Dr. Rick Tsai has spent the months since the derailment chronicling its impact and is now mounting a congressional campaign in response to what he insists has been a dereliction of duty, particularly at the federal level.
Despite assurances that the chemicals would be removed from the ground and water, Tsai said that his own testing revealed nearly twice as much benzene and almost five times more methylcyclohexane than the limit.
“If I can send a 7-year-old into that creek with a stick and he can find that, how can the [Environmental Protection Agency], with their millions of dollars, not poke around and find chemicals in Leslie Run?” Tsai asked. “It astounds me and it angers me that we’re being lied to, and I don’t know why.”
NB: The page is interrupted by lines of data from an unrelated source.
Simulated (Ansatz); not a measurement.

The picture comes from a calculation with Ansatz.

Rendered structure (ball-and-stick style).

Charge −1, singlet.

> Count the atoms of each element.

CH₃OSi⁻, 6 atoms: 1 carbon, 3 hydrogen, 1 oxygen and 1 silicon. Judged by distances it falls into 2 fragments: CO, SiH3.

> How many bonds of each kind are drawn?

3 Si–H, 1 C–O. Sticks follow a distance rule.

He echoed the complaints of many others in the community, concluding: “We’ve been forgotten. We’ve been abandoned. President Biden hasn’t even supplied one bottle of water. My wife and I supplied thousands, tens of thousands of dollars, straight to the residents for water and relief.”
Meanwhile, Biden is spending the final week of the year on yet another vacation, this time visiting the U.S. Virgin Islands.
His behavior is seen as an insult to East Palestine residents like Jessica Conard, who told The New York Times earlier this year that she feels as if the concerns of her family and her neighbors are insignificant to the Biden administration.
Krissy Ferguson took that sentiment to the next level, suggesting that the area’s GOP-leaning politics could be the reason the White House has essentially ignored the disaster.
“I believe that it is political for him,” she said. “I believe that if we were in a blue area, he would have come — and that hurts.”